June 23, 2009

I bought myself a bike. It is blue, it is easy to lift, it has a straight handlebar, and a bell. I have a friend in town who bikes, and is nervous, as I am, about cars and even about biking, and she agreed to come by on Sunday morning to pick me up for a very short ride with no hills. Because I was so pleased with my bike, and with myself, for having a bike and riding it, I had David take a picture of me standing by my bike, wearing a helmet and the pants I bought last summer, when David, Henry, John and I were in Vancouver, and the boys had said, firmly, that they didn’t want to ride in Stanley Park, so I dressed for the day’s activities as if we were not bike riding in Stanley Park, but when we got, with some effort, to Stanley Park, everyone decided they did want to go bike riding in Stanley Park, and I had to buy a pair of pants in the running store next to the bike rental shop, so that we could go bike riding in Stanley Park.

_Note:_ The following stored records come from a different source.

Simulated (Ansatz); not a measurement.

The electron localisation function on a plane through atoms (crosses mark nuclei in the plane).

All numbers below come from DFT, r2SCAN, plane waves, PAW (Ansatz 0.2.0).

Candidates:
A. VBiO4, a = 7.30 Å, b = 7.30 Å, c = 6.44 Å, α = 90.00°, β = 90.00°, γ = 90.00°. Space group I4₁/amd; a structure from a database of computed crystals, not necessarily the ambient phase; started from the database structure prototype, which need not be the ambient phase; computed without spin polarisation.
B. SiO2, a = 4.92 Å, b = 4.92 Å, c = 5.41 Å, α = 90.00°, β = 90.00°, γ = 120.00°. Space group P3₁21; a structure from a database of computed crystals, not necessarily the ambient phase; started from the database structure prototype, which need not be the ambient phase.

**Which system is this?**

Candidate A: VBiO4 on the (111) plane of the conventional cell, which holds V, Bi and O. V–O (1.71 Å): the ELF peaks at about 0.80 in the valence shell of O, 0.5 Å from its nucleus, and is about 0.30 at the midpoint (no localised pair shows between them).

Then, of course, I didn’t go riding in Stanley Park. Henry and I rented the bike, walked it through traffic, maneuvered it onto the very busy bike path, and biked almost to Stanley Park, when Henry said, Mom, I don’t want to ride this stupid bike. And because the last time Henry and I rode on a bike together he was hit by a car—he was basically all right, but all of us were shaken—and because I had recently sprained my ankle and was scared of bike riding, myself, we got off the bike and walked it back up the hill to the rental shop. Then, while John and David rode in Stanley Park, Henry and I moped around the entrance to Stanley Park, sitting on different benches and feeling frustrated about the fact that the world isn’t what other people make of it, and even though things seem like they will be nice things to do, and might be nice things to do, they are still things we’re not going to do.

It’s actually funny, really, that I like my new blue bike so much. I love it. I’ve gone to look at it in the garage a couple times, when I wasn’t even taking it out. I held this photo session with David. I'm afraid of certain physical activities, and I mistrust speed, so the only explanation I can offer is that while other people may enjoy biking for the freedom it promises, the speed, and the physical accomplishment, I love my new bike because I know that when things get hard, I'm going to walk it up the hill.

June 10, 2009

June 3, 2009

It’s very civilized here. The houses have small lawns, in the back, and the small lawns back onto each other. Sunday we walked down the street to our neighbor’s house for a block party, during which we sat in the back yard on chairs under the trees with a view of everyone else’s backyard stretching down into the distance. Music played, the host passed out glasses of iced coffee sweetened with sugar and milk, and the children shot each other with water guns. This was very civilized, as well. Civilizations make war, of course, but I meant more that water guns were a good way, on a warm spring morning, to cool each other off. And water guns distracted the children, so the adults could talk.

Talk turned to the fox. There was a fox among us, in our back yards, killing squirrels, and causing the dogs down our row of back yards to bark. Our hostess had been feeding her children breakfast one morning when the fox had appeared in her yard, stalked and killed a squirrel, and started to tear it apart. When she opened her back door and asked it to go it picked up the carcass and trotted off. What a nice fox, everyone said. Clean and polite. Not like the squirrels, which eat crocus bulbs by the hundred. Not like coyotes, which live farther north, and will eat decent-sized dogs.

That was Sunday, and on Monday the four of us got into the car to drop Henry at school, then David at the train, then Johnny at school. Henry’s school is close by, almost directly behind our house, and as soon as we dropped Henry off we heard crows yelling and saw the fox, our fox, brown and silver, being chased by three crows. We were running late, but we stopped to shoo the crows off, and to offer the fox a ride. The fox accepted, hopping into the back and riding along as far as the little woods that runs by the parkway, where he said goodbye. I do hope we see him again. The crows are a nuisance, and do terrible things to the tomatoes, but as far as I’m concerned, the fox is a friend.